A few comments on Shakespeare's
Julius Caesr, which I saw yesterday afternoon. Caesar was played (with panache) by
Geraint Wynne Davies; Brutus by
Ben Carlson; Antony by
Jonathan Goad;
Cassius by Tom Rooney.
Of those, I thought Rooney and Goad stood out. We saw Goad last year as Professor Harold Hill in
The Music Man, and he was great then, too.
maaseru commented, "He has the leading man look." Lots of power and presence. And though I never thought about the similarities before, there is a lot that Shakespeare's Marc Antony and Wilson's Harold Hill have in common: they have golden tongues and an admirable style, they make people love them, they're sympathetic heroes, and they lie eloquently for their cause. They use strategy - and prevarication - as a weapon and a tool, and are still, essentially, heroes.

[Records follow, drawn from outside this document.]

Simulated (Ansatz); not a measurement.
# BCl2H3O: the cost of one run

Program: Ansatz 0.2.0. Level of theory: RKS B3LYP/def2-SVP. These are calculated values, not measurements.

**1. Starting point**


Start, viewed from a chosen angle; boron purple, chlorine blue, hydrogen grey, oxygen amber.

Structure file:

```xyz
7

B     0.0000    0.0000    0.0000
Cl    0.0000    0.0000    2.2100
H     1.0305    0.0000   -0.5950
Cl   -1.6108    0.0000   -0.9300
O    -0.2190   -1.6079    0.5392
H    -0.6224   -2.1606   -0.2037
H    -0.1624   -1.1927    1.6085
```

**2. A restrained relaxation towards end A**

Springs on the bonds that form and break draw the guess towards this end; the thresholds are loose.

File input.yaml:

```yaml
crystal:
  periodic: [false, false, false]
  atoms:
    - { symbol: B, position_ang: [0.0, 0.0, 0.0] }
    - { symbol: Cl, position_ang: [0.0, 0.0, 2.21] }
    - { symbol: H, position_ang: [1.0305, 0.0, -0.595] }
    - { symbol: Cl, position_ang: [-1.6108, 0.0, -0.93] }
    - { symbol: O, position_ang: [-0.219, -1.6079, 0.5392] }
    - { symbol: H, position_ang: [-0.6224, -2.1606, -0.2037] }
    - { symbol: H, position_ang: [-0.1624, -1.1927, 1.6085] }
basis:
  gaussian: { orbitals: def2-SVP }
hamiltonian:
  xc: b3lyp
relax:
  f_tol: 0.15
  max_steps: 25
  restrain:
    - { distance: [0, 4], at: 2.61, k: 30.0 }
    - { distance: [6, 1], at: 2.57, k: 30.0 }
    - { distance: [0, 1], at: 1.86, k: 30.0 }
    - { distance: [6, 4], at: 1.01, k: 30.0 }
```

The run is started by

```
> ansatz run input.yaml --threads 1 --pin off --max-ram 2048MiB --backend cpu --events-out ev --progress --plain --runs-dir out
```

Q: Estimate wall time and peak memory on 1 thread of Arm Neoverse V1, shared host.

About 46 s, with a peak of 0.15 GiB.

Rooney as Cassius was lean and hungry enough, with a sort of focussed intesnity that made me make parallels in my mind between Cassius and Iago and Lady Macbeth. The last Cassius who stands out in my mind was Colm Feore, the first time I saw him - his performance was stunning, and put the performances of the other actors in the shade. Not so Rooney: he fit in perfectly and convincingly. I usually think of Brutus in
Caesar as a bit of a stubborn dupe: once convinced, too committed to back down, whether he really wants to kill Caesar or not.
I find Shakespeare's Caesar delightfully ambiguous, though it`s a treat to see one of my favourites looking at one of my favourite historical figures. Is Shakespeare`s Caesar a vainglorious triumpator setting himself up as a monarch? Or is he a benign statesman, destroyed by his countrymen's fear of tyranny? Shakespeare never clearly answers the question, so a lot of it it's in the direction. In this production, twentieth-century style images, and Caesar's luxurious costuming (which evoke the concept of an eastern potentate), maybe imply that he was setting himself up through personal ambition, and yet his love of his friends and the people seems sincere enough. Geraint Wynne Davies didn't answer the question for us: and I found his performance more show than substance. Which is, perhaps, just what Shakespeare would have wanted.
Still. I like a strong, sharp, cunning Caesar, good or bad, and that isn't what we get here. As in most performances of
Julius Caesar I've seen, Caesar is far eclipsed by the stronger characters of Brutus and Antony.
I was not terribly impessed by Ben Carlson as Hamlet, and not much impressed with his performance as Brutus here. It takes a lot to make me sympathetic to Brutus; as the text goes, his obsession with honour looks more like narcissism than Caesar's obsession with power. And yes, and yet, in act two, I became actually sympathetic to Brutus in this production, and his focus breaks down under the pressures of war - but not his courage.
I loved the reappearances of Caesar's ghost.
And I loved
Dion Johnstone as Octavius Caesar. My first thought - when he appeared in a rather severe 20th-century-style military uniform - was that he looked like a Vulcan. Seconds later he raised his right hand in a salute, plam out - no, he didn't spread his fingers in a Vulcan salute, but it was the next best thing.
Good costume: rag-bag costuming, as if they took and combined all the costumes of various eras in one show. And oddly, it (mostly) worked - I especially liked the replendent robe that Caesar wore at home with Calpurnia, black with golden dragon embroidered over it. Gorgeous. It seems that everyone in Caesar's family was black except himself - that was fun, too.
Good sets, oversized marble columns, with crumbled to ruin in the battle scenes like moments out of T.S. Eliot.